Sunday 10 February 2013

Mushroom Bruschetta with Brie

This one is soooo easy and super delicious for an appy or just a snack for yourself! The mushrooms are super versatile too. You can put them on a steak or stir them into pasta or risotto.

What you need:

Olive oil
2 cups of roughly chopped mushrooms, different mixed ones or just button ones
1 clove of garlic, minced
1/4 tsp of dried thyme
1 pinch of dried chilli flakes
1/2 tbsp or so of fresh lemon juice
About a tbsp of butter
A few sprigs of parsley, leaves picked
Salt and pepper to taste
1 small wheel of Brie, sliced thinly
1 clove garlic, sliced in half crosswise.
1/2 a baguette or sourdough loaf, sliced

SLICE your bread and place on a baking sheet. Put your oven on low broil. Put them in when mushrooms are looking about half cooked. Watch them so they don't get burnt!
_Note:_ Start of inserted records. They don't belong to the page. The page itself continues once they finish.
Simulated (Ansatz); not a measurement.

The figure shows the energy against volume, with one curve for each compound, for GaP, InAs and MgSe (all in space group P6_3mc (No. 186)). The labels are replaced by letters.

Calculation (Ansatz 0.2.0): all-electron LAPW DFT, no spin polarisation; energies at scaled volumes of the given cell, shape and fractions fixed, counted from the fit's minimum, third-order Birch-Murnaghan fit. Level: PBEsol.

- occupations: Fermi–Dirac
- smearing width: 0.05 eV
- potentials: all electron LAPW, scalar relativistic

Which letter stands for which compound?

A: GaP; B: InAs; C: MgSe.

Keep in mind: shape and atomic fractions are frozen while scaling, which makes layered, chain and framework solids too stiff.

HEAT a large frying pan on medium and add a couple glugs of olive oil. When hot add your mushrooms, minced garlic, thyme and chilli flakes. Sauté for about five minutes or so or until the mushrooms are tender and brown. Add the lemon juice and butter and stir to coat everything. Add about 2 tbsp of water and stir to make a saucy type coating on the mushrooms. Add the parsley and salt and pepper to taste.

When the bread is toasted rub the cut side of the garlic over each slice and top with a slice of Brie. Put them back in the oven to melt the Brie a bit. Then top them with the mushrooms.